From its very nomination, coalition is supposed to boost cooperation between parties involved. But in Yemen, and in direct contradiction to this notion, members from allied groups in the government and parliament find it a ground for quarrel.
The culture of 'our bull over-butts yours' still dominates mentality of many politicians in Yemen, who save no effort to improve their skills in faultfinding and provoking their counterparts in a supposed-to-be partnership accord. They want the errors of their partners to be credited into their own gain account, seeking to tell the public that their fellows, who achieve nothing, overdo those on the other side.
While there are imperfections in one group or the other, there must be goodwill and appreciable deeds. Criticism should neither mean exchange insults or reproaches, nor be used to clean rivals from desirable leading positions. It must be a means of correcting unintended mistakes, from whomever irrespective of their political affiliation.
If politicians think that the ordinary people are low-educated and can be deceived by depicting an opposing bloc as unsuccessful, even at the expense of the country, they will be mistaken and their these acts will be judged against them. They have to realize that political competition is a two-edged instrument that should serve the nation and its people.

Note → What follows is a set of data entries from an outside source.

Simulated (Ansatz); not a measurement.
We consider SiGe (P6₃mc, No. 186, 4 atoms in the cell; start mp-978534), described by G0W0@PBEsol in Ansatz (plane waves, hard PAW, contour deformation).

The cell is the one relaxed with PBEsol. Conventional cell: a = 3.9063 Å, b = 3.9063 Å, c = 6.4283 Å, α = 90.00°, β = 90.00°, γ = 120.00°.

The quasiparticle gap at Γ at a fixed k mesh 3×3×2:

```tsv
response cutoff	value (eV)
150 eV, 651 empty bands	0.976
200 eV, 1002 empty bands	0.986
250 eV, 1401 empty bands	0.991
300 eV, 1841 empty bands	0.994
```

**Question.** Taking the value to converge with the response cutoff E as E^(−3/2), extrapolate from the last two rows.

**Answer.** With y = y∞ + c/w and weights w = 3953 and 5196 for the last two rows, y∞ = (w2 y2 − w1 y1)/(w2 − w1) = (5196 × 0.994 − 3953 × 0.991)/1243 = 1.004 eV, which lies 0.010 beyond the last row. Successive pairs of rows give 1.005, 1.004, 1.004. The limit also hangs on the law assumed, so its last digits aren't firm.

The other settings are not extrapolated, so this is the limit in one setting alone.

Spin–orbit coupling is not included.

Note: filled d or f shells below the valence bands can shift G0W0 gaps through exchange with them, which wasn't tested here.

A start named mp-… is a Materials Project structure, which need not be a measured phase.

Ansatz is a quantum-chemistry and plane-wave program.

Almost all people believe that perfection is a divine attribute – but this should not be construed as an excuse for mismanagement – and there is a big difference between mistakes made while acting in the best national interests and those committed deliberately or because of lack of knowledge that can be easily acquired or sought from partner opponents.
Who makes no mistake makes nothing. And who makes any useful thing has the right to be hailed and the side slight mistakes have to be lessons learnt from for the future, but not stones thrown by glasshouse residents on neighbors.
We must all benefit from the ongoing reconciliation rule in building our nation and paving the way for a better future for our children.